Last weekend was the Academy Award presentations. Fittingly, just before I had my first theatrical success -- with Actors.
Actors are a Scala abstraction for multiprocessing. I've only really played with multiprocessing once, back in my waning days at Harvard. I tried writing some multithreaded Java code, and the results were pretty ugly. The code soon became cluttered with locks and unlocks and synchronized keywords, but my programs still locked up consistently. Multiple processes can be a real headache.
But, there's also the benefit -- especially since I have a brand new smoking fast oligoprocessor box (I keep some mystery in the precise number). Tools such as bowtie and BWA are multithreaded, but it would be useful to have some of the downstream data crunching tools enabled as well.

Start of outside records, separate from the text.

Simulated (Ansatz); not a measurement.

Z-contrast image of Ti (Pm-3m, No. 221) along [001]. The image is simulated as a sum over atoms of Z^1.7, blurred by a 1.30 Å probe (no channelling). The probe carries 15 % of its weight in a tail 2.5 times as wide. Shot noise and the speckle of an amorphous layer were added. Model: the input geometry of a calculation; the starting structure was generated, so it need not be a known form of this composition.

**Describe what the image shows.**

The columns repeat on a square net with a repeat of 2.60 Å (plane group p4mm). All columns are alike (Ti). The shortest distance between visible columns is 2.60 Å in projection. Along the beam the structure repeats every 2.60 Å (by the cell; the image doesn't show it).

Actors are a high level abstraction which relies on message passing. Each Actor (or non-Actor process) communicates with other Actors by sending an object. The Actor figures out what sort of object has been thrown its way and acts on it. A given Actor will execute its tasks in the order given, but across the cast there is no guarantees; everything is asynchronous. Each Actor behaves as if it has its own thread, though in reality a pool of worker threads manages the execution of the Actors -- threads tend to be heavyweight to start up, so this scheme minimizes that overhead and thereby encourages casts of millions -- but I won't emulate de Mille for some time.
My first round of experiments left me with new bruises -- but I did come out on top. Some lessons learned are below.
First, get the screenplay nailed down as much as possible before involving the Actors. Debugging multithreaded code brings on its own headaches; don't bring down that mess of trouble before you need to. For example, in the IDE I am using (Eclipse with the Scala plug-in, which some day I will rant about) if you hit a debugging breakpoint in one thread the others keep going. In my case, that meant a println statement from my master process saying "I'm waiting for an Actor to finish" -- which kept printing and thereby prevented me from examining variables (because in Eclipse, if Console is being written to it automatically pops to center stage).
A corollary to this is after several iterations I had improved the algorithm so much it probably didn't need Actors any more! I really should time it with 0, 1 and 2 Actors (and both permutations of 1 actor -- the code runs in 3 stages and a single actor can do either the last one or the last two) -- the code is about 2/3 of the way to enabling that. Actually, one reason I went through a final bit of algorithmic rethink was the fact that the Actor enabled code was still a time pig -- the rethought version ran like a greased pig.
Second, remember the abstraction -- everything is passed as messages and these messages may be processed asynchronously. More importantly, always pretend that the messages are being passed by some degree of copying. An early version of my code ignored this and had code trying to change an object which had been thrown to an Actor. This is a serious no-no and leads to unpredictable results. You give stage commands to your Actors and then let them work!
Third, make sure you let them finish reciting their lines! My first master thread didn't bother to check if all the Actors were done -- which led to all sorts of interesting run-to-run variation in output which was mystifying (until I realized it was the synchrony problem). Checking for being done isn't trivial either. One way is to have a flag variable in your Actor which is set when it runs out of things to do. That's good -- as long as you can easily figure out how to set it. You can also look to see if an Actor is done processing messages -- except checking for an empty mailbox doesn't guarantee it is done processing that last message, only that it has picked it up. One approach that worked for my problem, since it is a simple pipelining exercise, is to have Actors throw "NOP" messages at themselves prior to doing any long process -- especially when the master thread sends them a "FLUSH" command to mark the end of the input stream. Such No OPeration messages keep the mailbox full until it gets done with the real work.
So, I have a working production. I'll be judicious in how I use this, as I have discovered the challenges (in addition to the problems I solved above, there is a way to send synchronous messages to Actors -- which I could not get to behave). But, I am already thinking of the next Actor-based addition to some of my code -- and my current treatment is pretty complicated. But, a plot snip here and a script change there and I should be ready for tryouts!